Nonesuch, Francis Spufford
Read courtesy of the publisher and NetGalley. It’s out at the start of March.
Firstly: be aware that this is the first of a duology. Did I know this going in? No. Did I think it would have an amazing conclusion? Yes. Did it have a great conclusion? Yes. Did I then turn the page to discover “To be concluded”? What do you think.
So it’s the eve of World War 2, as the novel opens. Iris works in London, for a stockbroker; what she really wants is to be the stockbroker, but that’s not happening for a woman in England in 1939. She’s also a self-identified ‘bad girl’: she has relationships with men that are largely transactional – not strictly in the sex-work sense, but in the sense that she’s definitely looking to get something out of it. Mostly she’s looking to move up in the world, away from her suburban roots (it is England in 1939).
Then she meets Geoff, and then a weird Watcher follows her home, and then World War 2 starts, and then the Blitz begins. It’s a lot.
This is most definitely a fantasy novel. There are “angelic beings” – for want of a better term (they’re definitely not angelic in the sense of perfectly good, because I’m pretty sure that would rule out being sarcastic); there’s a shadowy occult society, and magic is real if hard to access, and eventually there is Nonesuch – a place where, if you can access it, you might change history.
And yet. The fantastical elements are a surprisingly small part of the story. An enormous amount of the book is actually about surviving in London in 1939 and 1940. Everyone surviving – the descriptions of bomb shelters, and the lack of supplies, and general atmosphere of fear are exquisitely drawn. And Iris surviving – how she has lived up til now (perfectly well, if sometimes precarious), how that changes when she meets Geoff (much more complicated), various real and important moral quandaries. It’s not that the fantastical elements were extraneous – I was always itching to go back to them – but the mundane sections didn’t bore or worry me, or make me impatient. They’re necessary and they’re amazing.

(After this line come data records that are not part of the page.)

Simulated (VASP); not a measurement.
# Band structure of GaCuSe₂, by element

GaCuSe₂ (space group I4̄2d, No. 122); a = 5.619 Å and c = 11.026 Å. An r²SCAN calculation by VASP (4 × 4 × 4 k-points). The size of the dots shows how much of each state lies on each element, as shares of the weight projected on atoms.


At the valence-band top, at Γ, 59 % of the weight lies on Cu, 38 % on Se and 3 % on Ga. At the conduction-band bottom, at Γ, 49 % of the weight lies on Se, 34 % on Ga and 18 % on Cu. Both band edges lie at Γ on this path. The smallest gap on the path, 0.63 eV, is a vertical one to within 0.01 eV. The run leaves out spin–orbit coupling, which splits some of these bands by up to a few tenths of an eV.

I have never read anything by Spufford, and I was actually quite surprised to discover he’s a he. Iris is drawn so convincingly, and sympathetically, with determination and ambition and unwelcome vulnerability; she’s so angry when she’s vulnerable but never made to seem lesser to the reader when she is – I just assumed it was a woman writing her. So that was a shock, but takes nothing away from Iris. She’s vital and alive, she makes bad decisions and sometimes she makes them right, she’s brave and she has to make real decisions about morality, and living with her brain and ambition in 1939 must have truly sucked.
If I could hold my breath until the sequel arrives I would consider it, but that would be stupid. I’m so excited that I am really quite nervous to see where it goes.
Object Lessons: Snack
I read this courtesy of NetGalley and the publisher, Bloomsbury. It’s out now.
Like the other excellent Object Lessons books, this combines a deeply personal reflection on the topic along with some historical, cultural, and almost anthropological observations. It’s such a short book – barely over 100 pages – but it covers a lovely range of topics. Chapters include: Origin stories; Infantile Snacks; Fruits and Vegetables; Guilty Pleasures; and Chocolate and Dried Squid. One of those chapters is only a page long.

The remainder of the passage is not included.